Anna Bokov
Teaching Architecture to the Masses: Vkhutemas and the Pedagogy of Space, 1920-1930 (2017)
Abstract:
My dissertation explores the mass character of early twentieth century design education in Soviet Russia as an essential condition for the modernist paradigm. The Higher Art and Technical Studios in Moscow, known as Vkhutemas (Russian: BxyтeMac, acronym for Vysshiye Khudozhestvenno-Tekhnicheskiye Masterskive) adopted the “objective method” in order to facilitate instruction on a mass scale. The objective method translated contemporary scientific knowledge and abstract visual language into modern design pedagogy. The central figures in this undertaking—the architects and pedagogues Nikolay Ladovsky, Vladimir Krinsky, and Nikolay Dokuchaev—called themselves “Rationalists,” believing that they had devised a “rational” knowledge of form and space based on universal principles and the laws of perceptual psychology. Their colleagues, Vasily Kandinsky, Alexander Rodchenko, Lazar Lissitzky, and Moisey Ginzburg, contributed to shaping the Rationalist doctrine through their theorization, teaching, design, and critiques.

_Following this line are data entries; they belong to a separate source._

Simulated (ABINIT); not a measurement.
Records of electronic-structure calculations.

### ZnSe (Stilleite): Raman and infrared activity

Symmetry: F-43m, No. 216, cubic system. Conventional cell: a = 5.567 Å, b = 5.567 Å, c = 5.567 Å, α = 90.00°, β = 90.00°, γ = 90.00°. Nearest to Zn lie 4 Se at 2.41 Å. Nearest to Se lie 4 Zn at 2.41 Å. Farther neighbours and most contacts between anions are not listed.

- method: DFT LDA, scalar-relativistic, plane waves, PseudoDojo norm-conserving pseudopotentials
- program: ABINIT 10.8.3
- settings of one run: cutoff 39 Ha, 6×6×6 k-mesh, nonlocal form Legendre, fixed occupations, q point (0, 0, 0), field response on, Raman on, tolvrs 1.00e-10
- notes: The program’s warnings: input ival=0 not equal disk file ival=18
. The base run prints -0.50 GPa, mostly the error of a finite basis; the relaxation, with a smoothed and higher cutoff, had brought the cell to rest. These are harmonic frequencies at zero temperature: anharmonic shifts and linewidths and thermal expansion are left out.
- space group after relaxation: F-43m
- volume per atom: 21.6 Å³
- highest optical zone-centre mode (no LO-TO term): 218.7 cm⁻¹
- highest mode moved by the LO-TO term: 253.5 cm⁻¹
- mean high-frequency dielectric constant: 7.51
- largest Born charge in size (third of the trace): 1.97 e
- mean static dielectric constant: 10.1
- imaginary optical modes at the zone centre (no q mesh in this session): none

The core curriculum at Vkhutemas was the first venture of its kind to implement an accessible mass design education. It combined nascent industrialized and long-standing academic methods to initiate a new type of pedagogy, which I call universalist. A significant condition of this educational agenda was that the subject itself was deductive and stripped of historicized embellishment, as the principal elements explored in the core curriculum—space, volume, color, plane, and line—were a priori abstract. Since modernism as a sphere of knowledge, was untested at the time, all of the established conventions of existing design education had to be reexamined.
As opposed to the classical training that required knowledge of historical canons, the universalist approach was explorative in nature and built around a continuous feedback between assignments and solutions. The top down academic instruction was recast into a model of open mass education based on active exchange between students and teachers. The thesis examines the way in which the Vkhutemas core curriculum exercises challenged the established canons of academic tradition by replacing it with an open- ended inquiry into abstract form and traces how the resultant architectonic experiments were articulated into architectural and urban projects within the framework of the school’s advanced studios. This universalist educational model is explored through four separate channels—the institution, its research, its pedagogy, and its practice—each grounded in a different set of historical sites. The first chapter of the dissertation focuses on the institution, from its immediate context to its international outreach; the second is grounded within the research organizations and laboratories of Vkhutemas, contextualizing these through the theoretical doctrines and scientific achievements of its time; the third looks inside the classrooms, focusing on the methods and materials of the core curriculum; while the fourth addresses the pedagogy and practice of architecture, shifting its focus to the city itself—whether to its streets or the sky above it.
Bio:
Anna Bokov is an architect, urban designer, educator, and historian. She holds a Ph.D. from Yale University, a Master’s degree in Architecture from the Harvard Graduate School of Design, and a Bachelor’s degree in Architecture from Syracuse University. She has taught at the Cooper Union, Yale School of Art, Northeastern University School of Architecture, the Moscow Architectural Institute, and Strelka Institute.
Anna has worked as an architect and urban designer with Office for Metropolitan Architecture in Rotterdam; NBBJ in Moscow; Gluckman Mayner Architects and Polshek Partnership (Ennead) in New York; and the City of Somerville Office of Strategic Planning and Community Development in Somerville, Massachusetts. She has served as an editor for the Project Russia magazine, a leading architectural periodical in Russia. Her work has been presented at the Walker Art Center, Venice Biennale, Moscow Architectural Biennale, and AIA New York.